Tornado Terror in St. Louis: 'Grown Men Were Crying'

VIDEO: 25 tornados across 5 states makes this a record month for violent weather.
WATCH St. Louis Tornado Devastates Region

St. Louis' Lambert Airport remains closed indefinitely today after a tornado caused such terrible damage to the main terminal that one witness said, "Grown men were crying."

The storm seemed to come out of nowhere Friday night, witnesses said, and when it did it ripped part of the roof off the airport's main concourse, blew out glass windows and wreaked havoc on the runway, damaging a handful of planes.

Missouri resident Rebecca Finland, who was waiting in her car with her baby to pick up her husband, said the tornado lifted her car into the air and something hit her child as the vehicle was tossed around.

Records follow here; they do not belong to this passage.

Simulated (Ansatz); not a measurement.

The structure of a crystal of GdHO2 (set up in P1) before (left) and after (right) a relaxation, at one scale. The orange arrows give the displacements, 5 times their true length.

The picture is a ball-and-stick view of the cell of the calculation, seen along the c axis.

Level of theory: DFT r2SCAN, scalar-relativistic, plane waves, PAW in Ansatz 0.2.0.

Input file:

"Skies went totally black," Finland said. "The wind picked the car up."

Airport, state and city officials are now focused on getting the airport reopened as soon as possible.

"It's going to take a while before the C concourse can be functional," airport director Rhonda Hamm-Niebruegge said. "A good portion of the roof is absolutely gone, every window is out of that as well as extensive damage to a number of the actual restaurants and stuff in the concourse."

She said one passenger jet was severely damaged and five or six others sustained lesser damage.

St. Louis Mayor Francis Slay said today that already crews have made dramatic progress cleaning things up at the airport.

"I was stunned by the condition that it was in, the damage that the airport sustained, particularly the C concourse," Slay said today, when he returned to the airport after touring it shortly after the storm hit. "I'm back here this morning and I'm stunned, the condition the airport is in, it looks a whole lot better than it did last night."

They hope to restore the airport to 70 percent operating capacity by Sunday, though they cautioned that to achieve that, they need to first restore electricity to the facility.

The tornado caused widespread damage and power outages in St. Louis County. As many as 47,000 customers were without power immediately after the storm. Some 36,000 customers remained without power today, and power company officials said many could remain in the dark until Monday.

"We're looking at the circuits and trying to find out exactly how long it's going to take us to restore everybody's power," Ameren Missouri spokesman Dave Wakeman said. "Right now we think people should plan for several days, through today, tomorrow and into Monday for outages."

There were 1,000 utility workers were out this morning assessing the damage, and Missouri Gov. Jay Nixon planned to tour the area in the afternoon.

According to preliminary reports, approximately 50 homes were badly damaged in Maryland Heights, a community near the airport, and there were more damaged homes and downed power lines littering other nearby communities. The National Weather Service reported damage consistent with winds gusting over 135 miles per hour during the brunt of the storm.

Most of the danger at the airport resulted from shattered glass, which was sent flying when approximately half of the windows in Terminal 1 blew in as the storm hit.

One passenger at the airport, Dianna Merrill, described the scene to the Associated Press.

"Glass was blowing everywhere. The ceiling was falling. The glass was hitting us in the face. Hail and rain were coming in. The wind was blowing debris all over the place," she said. "It was like being in a horror movie. Grown men were crying. It was horrible."

Despite the damage, officials said they were relieved that only five people injured at the airport needed to be transported to the emergency room, and all of them were treated and released.

"We're fortunate we didn't have large [numbers] of injuries," Hamm-Niebruegge said. "When you look at the devastation around, it really is a miracle there were no fatalities."

According to the National Weather Service, the storm was one about two dozen tornadoes that hit across five Midwest states Friday, and it is likely that there are more to come, especially in Oklahoma and Arkansas.

"We do anticipate a lot of heavy rain across the Ohio Valley, so we do anticipate a lot of river flooding," NWS lead forecaster Bob Oravec said. "There will be potential for additional severe weather over the next several days."